Spain's Congress to investigate 'Operation Catalonia' to discredit pro-independence politicians

Former PM allegedly blackmailed sources to obtain compromising information on opponents

Former Spanish president Mariano Rajoy upon losing the vote of no confidence (by ACN pool)
Former Spanish president Mariano Rajoy upon losing the vote of no confidence (by ACN pool) / ACN

ACN | Barcelona

September 16, 2022 10:59 AM

Spain's Congress voted in favor of launching an investigation into 'Operation Catalonia', the alleged strategy used by former conservative PM Mariano Rajoy by which he supposedly blackmailed sources to secure compromising information on pro-independence politicians.
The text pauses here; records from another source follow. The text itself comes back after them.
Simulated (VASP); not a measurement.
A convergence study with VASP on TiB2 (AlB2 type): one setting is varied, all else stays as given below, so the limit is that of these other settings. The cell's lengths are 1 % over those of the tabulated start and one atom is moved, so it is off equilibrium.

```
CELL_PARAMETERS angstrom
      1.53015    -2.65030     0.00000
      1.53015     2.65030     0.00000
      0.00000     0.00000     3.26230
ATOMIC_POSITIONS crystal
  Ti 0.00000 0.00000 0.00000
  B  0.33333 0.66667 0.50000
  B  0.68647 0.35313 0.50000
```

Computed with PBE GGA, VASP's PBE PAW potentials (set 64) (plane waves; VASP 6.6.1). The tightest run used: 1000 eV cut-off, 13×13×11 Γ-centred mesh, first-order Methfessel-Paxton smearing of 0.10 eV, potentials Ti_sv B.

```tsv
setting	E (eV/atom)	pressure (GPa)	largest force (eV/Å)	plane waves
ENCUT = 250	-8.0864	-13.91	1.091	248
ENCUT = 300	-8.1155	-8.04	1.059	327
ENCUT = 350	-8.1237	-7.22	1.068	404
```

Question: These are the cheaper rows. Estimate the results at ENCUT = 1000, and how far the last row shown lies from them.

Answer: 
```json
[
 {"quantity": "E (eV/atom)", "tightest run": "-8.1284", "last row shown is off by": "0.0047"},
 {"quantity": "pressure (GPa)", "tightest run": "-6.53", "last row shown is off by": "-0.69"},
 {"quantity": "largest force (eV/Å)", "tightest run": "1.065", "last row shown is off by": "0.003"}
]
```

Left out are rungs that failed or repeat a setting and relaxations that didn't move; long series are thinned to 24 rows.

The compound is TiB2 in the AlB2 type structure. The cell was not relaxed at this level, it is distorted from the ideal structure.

This comes three months after the neighboring microstate of Andorra announced an inquiry into Rajoy and two of his former ministers, Jorge Fernández Díaz and Cristóbal Montoro, where they have been accused of pressuring bank officials in 2014 into providing them with account details of former Catalan president Jordi Pujol and his family and then-president Artur Mas as well as then-vice president Oriol Junqueras.

The congressional investigation, however, will be somewhat broader than the Andorran one as it will look into "the alleged irregularities that link high-ranking officials and police commands, as well as their relationship with possible private networks or lobbies, their possible interference in the sovereignty of other countries and this plot's connections with the so-called 'Operation Catalonia'."

The motion to investigate these allegations was passed in Spain's Congress on Thursday with the support of Catalonia's pro-independence parties Esquerra, Junts, and CUP, as well as the Basque Bildu, Galician BNG, and the Spanish cabinet parties Podemos and the Socialists, who accepted the measure after it was amended to only include former conservative executives.

Junts, which has long taken a more confrontational approach to Spanish authorities than Esquerra, criticized this amendment as "Socialist blackmail" that those in favor of the investigative committee have had to accept as "a lesser evil."

"The Socialist party is not alien to Spain's repression of Catalonia," Junts MP Joan Pagès contended.

The Socialists, meanwhile, highlighted that this would be Congess' fourth investigation into the People's Party's corruption, while the conservative party called it "a desperate attempt to delegitimize" them.